Thinking is where the real work happens. The agent takes what it sensed and processes it against a knowledge base. That knowledge base holds three kinds of thing: facts your organisation holds (prices, locations, availability), rules and policies the agent must follow (spend caps on hotels, preferred suppliers), and the goals you've asked it to achieve. The agent reasons through all of this, breaks down complex tasks into smaller steps, and works out a plan. It uses simple if-then logic, pattern recognition from examples it has seen before, and language model reasoning to think itself through to an answer.
Acting is the output. The agent might generate text or speech, write to a database, trigger an alert, or control something physical. In the travel booking example, the action is talking to the airline and hotel systems to make the reservations.

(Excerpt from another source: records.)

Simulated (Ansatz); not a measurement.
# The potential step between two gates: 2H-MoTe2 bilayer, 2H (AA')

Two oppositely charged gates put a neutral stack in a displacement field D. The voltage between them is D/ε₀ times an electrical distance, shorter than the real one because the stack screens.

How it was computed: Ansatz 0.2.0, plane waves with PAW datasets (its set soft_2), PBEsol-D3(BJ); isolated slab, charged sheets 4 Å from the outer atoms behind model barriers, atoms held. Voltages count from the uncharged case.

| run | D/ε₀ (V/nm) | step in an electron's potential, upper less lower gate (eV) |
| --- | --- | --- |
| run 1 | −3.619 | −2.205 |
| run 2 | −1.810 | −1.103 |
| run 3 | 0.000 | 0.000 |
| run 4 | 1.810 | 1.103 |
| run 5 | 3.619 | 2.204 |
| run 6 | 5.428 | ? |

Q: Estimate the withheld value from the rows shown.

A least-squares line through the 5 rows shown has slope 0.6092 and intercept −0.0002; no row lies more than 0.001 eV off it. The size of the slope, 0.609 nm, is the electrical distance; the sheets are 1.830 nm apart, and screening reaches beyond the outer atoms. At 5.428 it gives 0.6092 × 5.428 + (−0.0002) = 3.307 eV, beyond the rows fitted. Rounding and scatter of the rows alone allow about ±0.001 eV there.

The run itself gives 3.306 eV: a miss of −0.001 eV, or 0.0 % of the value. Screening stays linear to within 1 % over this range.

The feedback loop closes the circle. After the agent acts, you or the system itself checks: did that work? Did it match what we wanted? The agent learns from that feedback, either because you give it a thumbs up or down, or because it checks itself whether an action got it closer to the goal. Over time, it gets better and more personalised.
Picture a support team handling refund requests. Each request needs approval from three departments, a check against policy limits, and sometimes a call to the finance system. That is exactly the work an agent can handle: it takes in the request details (sensing), checks policy rules and spending caps against a knowledge base (thinking), approves or escalates the decision and logs it (acting), and learns whether its judgement was right when a manager reviews it next week (feedback). The team doesn't disappear. Someone still checks tricky cases. But the routine ones flow faster, and the team spends their time on what really needs a person.
Try this
Find one process your team runs where the same policy rules apply every time, data lives in a system or document, and a person has to look things up and make a decision. That is probably a job that fits the sensing-thinking-acting anatomy. Write down the three layers for it: what information comes in, what knowledge or rules matter, and what action does the person take. You have just sketched out an agent.
Common questions about how AI agents work
How does an AI agent work?
An AI agent works by moving information through three layers: sensing, thinking, and acting. Sensing is when it takes information coming in, such as text you type or an API call flagging that something has happened. Thinking is when it processes that against a knowledge base of facts, rules, and goals to work out a plan. Acting is when it produces an output, like generating text, writing to a database, or triggering an alert. A feedback loop closes the circle, so the agent checks whether the action worked and improves over time.
Take booking a work trip. The agent senses the dates and destination you give it, thinks by checking those against your stored preferences and spending caps, and acts by booking with the airline and hotel systems.
What are the main parts of an AI agent?
An AI agent has three core parts: sensing, thinking, and acting.
- Sensing: how it gets information in.
- Thinking: where it reasons over a knowledge base of your facts, your rules and policies, and the goals you set.
- Acting: the output it produces.
A feedback loop sits around these three, letting the agent check its work and get better over time. On a customer support desk, sensing is the incoming ticket, thinking is checking it against your refund policy, and acting is approving the refund or escalating it.
How do AI agents sense, think and act?
Sensing, thinking and acting is the basic anatomy of an AI agent. Sensing is when it takes information coming in. Thinking is when it processes that against a knowledge base of facts, rules and goals. Acting is when it produces an output, such as making a booking or logging a decision. A feedback loop then checks whether the action matched what you wanted, either through a thumbs up or down from you or the agent checking itself, so it improves and becomes more personalised over time.
On a support desk handling refund requests, the agent senses the request, thinks by checking it against your policy limits, and acts by approving the refund or escalating it to a manager.
Where does an AI agent get its knowledge to make decisions?
An AI agent reasons against a knowledge base that holds three kinds of thing. The first is facts your organisation holds, such as prices, locations and availability. The second is rules and policies it must follow, such as spend caps and preferred suppliers. The third is goals you have asked it to achieve. It works through all of this using simple if-then logic, pattern recognition from examples it has seen, and language model reasoning. For a work trip, that knowledge base is the prices, locations and availability it looks up, the business spend caps and preferred travel partner it must follow, and the goal of booking the trip, which the agent reasons over to make the reservations.
Note: an agent is only as good as the facts, rules, and goals you give it, so the routine processes where your policies are clear and written down are the best places to start.